The Dili dawn provokes visceral feelings. Roosters, wild dogs, pot holes, pigs and nocturnal shadowy figures navigated by the occasional flickering security light, the smells of wood burning, LA cigarette smoke and fried rice mingle before getting to the water front, where you taste sea salt and dust with the first breath.
A lone motorcyclist is indistinguishable from the dark due to a malfunctioning front light - you only realise you were close to collision when you see the brake light moving slowly past. Teenage lovers huddling on the beach near Esplanada. Changing of the guard at the US Embassy as security personnel with army fatigues swap shifts. A stocky figure shadowboxing frantically in the park by the police station near the lighthouse with moonlight illuminating his controlled aggressive dance.

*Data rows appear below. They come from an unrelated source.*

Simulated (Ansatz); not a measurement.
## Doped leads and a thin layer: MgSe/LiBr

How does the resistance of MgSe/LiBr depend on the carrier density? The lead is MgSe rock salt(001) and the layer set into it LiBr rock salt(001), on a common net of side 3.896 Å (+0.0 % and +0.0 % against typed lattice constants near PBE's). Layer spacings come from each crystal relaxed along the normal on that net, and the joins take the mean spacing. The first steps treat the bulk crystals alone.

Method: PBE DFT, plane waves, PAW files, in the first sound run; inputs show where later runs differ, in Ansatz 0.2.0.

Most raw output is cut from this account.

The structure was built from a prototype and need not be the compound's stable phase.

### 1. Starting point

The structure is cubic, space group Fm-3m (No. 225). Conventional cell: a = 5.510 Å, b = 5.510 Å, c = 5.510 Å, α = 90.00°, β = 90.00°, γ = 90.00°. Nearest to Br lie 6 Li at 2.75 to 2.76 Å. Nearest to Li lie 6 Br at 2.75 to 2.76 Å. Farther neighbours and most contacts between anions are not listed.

Near Fatuhada markets a fire burns which illuminates shirtless human figures holding knives carving flesh which on second glance is a pig for the day's markets. Teenage martial artists practice high kicks on the sand toward the pier and greet you warmly. Then sunrise transforms everything into awe inspiring beauty, the pink sky, the buzz of the early mikrolets, the white sand, the encouraging nods of other joggers, the waves gently massaging the coast, the sight of Cristo Rey in the distance, the smell of freshly brewed coffee at Letefoho, the bondias and smiles of the Marconi community. In no other place I've been has the morning been so unknowable and initially sinister and then transformed into being so euphoric as darkness turns into light.